After protests to the UK, which drafted the UN Security Council Presidential Statement on Varosha, the Cyprus government succeeded in having a reference to the “Turkish and Turkish Cypriot leaders” included. The first and the second draft of the statement, while expressing concern about the July 20 announcement “on the further reopening of a part of the fenced-off area of Varosha,” avoided mentioning the Turkish and Turkish Cypriot leaders, angering Nicosia, and forcing Ireland, India and China to break the silence procedure.

US Secretary of State Antony Blinken also advocated a strong reaction by the Security Council and described the Turkish action, as “provocative, unacceptable.” On Friday the government spokesman said President Anastasiades had asked the President of the European Council Charles Michel for a strong reaction from the EU. Michel said there would be a further reaction, after the UN Security Council decisions were announced, even though Nicosia’s wish for an extraordinary meeting of the European Council on the matter seems unlikely to happen.

These statements are welcome and having the international community almost unanimously censure Turkey for its unlawful action offers a certain moral satisfaction to Greek Cypriots, but what is the practical import? Can verbal condemnations stop the opening, in stages, of the fenced-off area of Varosha? There are two strong-worded UN Security Council resolutions on Varosha – 550 (1984) and 789 (1992) – the only benefit of which was stopping Turkey from settling the town until now. But there has never been the slightest hint of Turkey complying with the resolutions call for transferring Varosha to UN administration.

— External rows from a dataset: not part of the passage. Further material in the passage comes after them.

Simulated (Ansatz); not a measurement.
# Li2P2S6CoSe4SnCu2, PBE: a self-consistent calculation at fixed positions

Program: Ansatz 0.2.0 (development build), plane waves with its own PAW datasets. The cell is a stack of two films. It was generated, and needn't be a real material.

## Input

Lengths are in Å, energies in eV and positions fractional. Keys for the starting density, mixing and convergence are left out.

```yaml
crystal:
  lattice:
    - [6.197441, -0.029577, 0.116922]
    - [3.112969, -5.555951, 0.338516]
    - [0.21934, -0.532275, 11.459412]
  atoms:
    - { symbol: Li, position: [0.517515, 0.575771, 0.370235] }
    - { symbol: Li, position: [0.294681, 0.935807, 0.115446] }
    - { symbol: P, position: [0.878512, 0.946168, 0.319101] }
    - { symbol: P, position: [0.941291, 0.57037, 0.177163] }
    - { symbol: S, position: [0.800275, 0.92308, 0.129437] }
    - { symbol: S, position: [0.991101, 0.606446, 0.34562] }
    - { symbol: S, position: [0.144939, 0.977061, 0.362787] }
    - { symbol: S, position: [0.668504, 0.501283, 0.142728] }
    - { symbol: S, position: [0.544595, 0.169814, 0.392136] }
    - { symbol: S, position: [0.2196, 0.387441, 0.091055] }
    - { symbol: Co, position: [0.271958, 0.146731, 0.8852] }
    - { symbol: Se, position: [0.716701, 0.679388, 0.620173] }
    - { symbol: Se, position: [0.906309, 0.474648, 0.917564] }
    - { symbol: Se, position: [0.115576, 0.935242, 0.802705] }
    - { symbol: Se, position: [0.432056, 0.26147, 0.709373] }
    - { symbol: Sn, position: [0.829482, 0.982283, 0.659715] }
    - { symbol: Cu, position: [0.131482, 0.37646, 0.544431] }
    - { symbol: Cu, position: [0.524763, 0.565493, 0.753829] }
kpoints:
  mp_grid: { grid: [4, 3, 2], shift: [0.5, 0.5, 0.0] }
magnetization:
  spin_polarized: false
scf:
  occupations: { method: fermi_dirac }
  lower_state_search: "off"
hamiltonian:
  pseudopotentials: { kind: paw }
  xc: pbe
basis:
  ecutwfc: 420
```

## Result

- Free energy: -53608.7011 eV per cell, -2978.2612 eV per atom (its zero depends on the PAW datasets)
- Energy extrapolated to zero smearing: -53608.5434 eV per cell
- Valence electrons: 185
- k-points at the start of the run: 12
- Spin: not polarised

The process of the opening up may be slowed down as a consequence of the international reaction but the possibility of President Erdogan backing down is, at best, minimal. Turkey would argue that it has invited the Greek Cypriot owners of the properties in the area opened for settlement to return, partly in line with the UN resolutions, and carry on. The UN has no power to stop Turkey, as we know, while the EU has shown reluctance to confront Turkey over Cyprus, much less so now that Greece and Turkey are engaged in a level of dialogue. The concern in Brussels was that Greece was being dragged into the Cyprus-Turkey dispute over gas, but this is no longer the case.

The question is what will happen when the condemnations are over? What would we do with the UNSC presidential statement that names the Turkish and Turkish Cypriots leaders as the perpetrators of the violation of UN resolutions? It will not stop Turkey’s unlawful action on Varosha. Cyprus could try to place obstacles in the Turkey-EU positive agenda, but how successful would such a policy be? Anastasiades might be able to block a decision or two but for how long? All this would achieve would be to turn most of our EU partners, who want good relations with Ankara, against Cyprus, which in the long run will cause more harm to Cyprus than to Turkey.

In the end, if past experience is anything to go by, the only thing we can realistically expect as a consequence of the Varosha development is that it may give rise to another attempt by the UN, probably backed by the US, to bring the two sides to the negotiating table. Whether it will succeed is another matter given that Turkey has moved on from the bizonal bicommunal federation, but the fact remains that the international community, including the EU, believes the only way to resolve the disputes over oil and gas and now Varosha is a settlement. That Turkey is now looking at a different type of settlement, based on sovereign equality, is of no concern to anyone except the Greek Cypriots.

The main responsibility for what is happening belongs to the Anastasiades government for the gross miscalculation of unjustifiably overestimating its ability to influence events through trilateral alliances that would supposedly give it a regional edge and render a settlement superfluous. Now, even Greece, which was dragged into these alliance games, has side-lined Cyprus, talking directly to Israel and Egypt about energy cooperation and trying to resolve its bilateral disputes with Turkey with little, if any, consideration for the Cyprus problem. Anastasiades’ assumption that the status quo could be maintained without problems until the end of his term has also proved mistaken. The evolution of the status quo into the two-state solution, that by all accounts is his preferred option, would not have happened without the opening of Varosha at some point in the process by the Turks. Was Anastasiades not aware of this?

In the last week, public attention was diverted to the wording of the Security Council statement, the duplicity of Britain, how the EU would react to Turkey’s actions, but these are side-issues. What we should ask is how we have managed for the fenced-off area of Varosha – the only part of occupied Cyprus that has not been settled – that was kept empty for 47 years with a view of being returned to the Greek Cypriots, will now not be?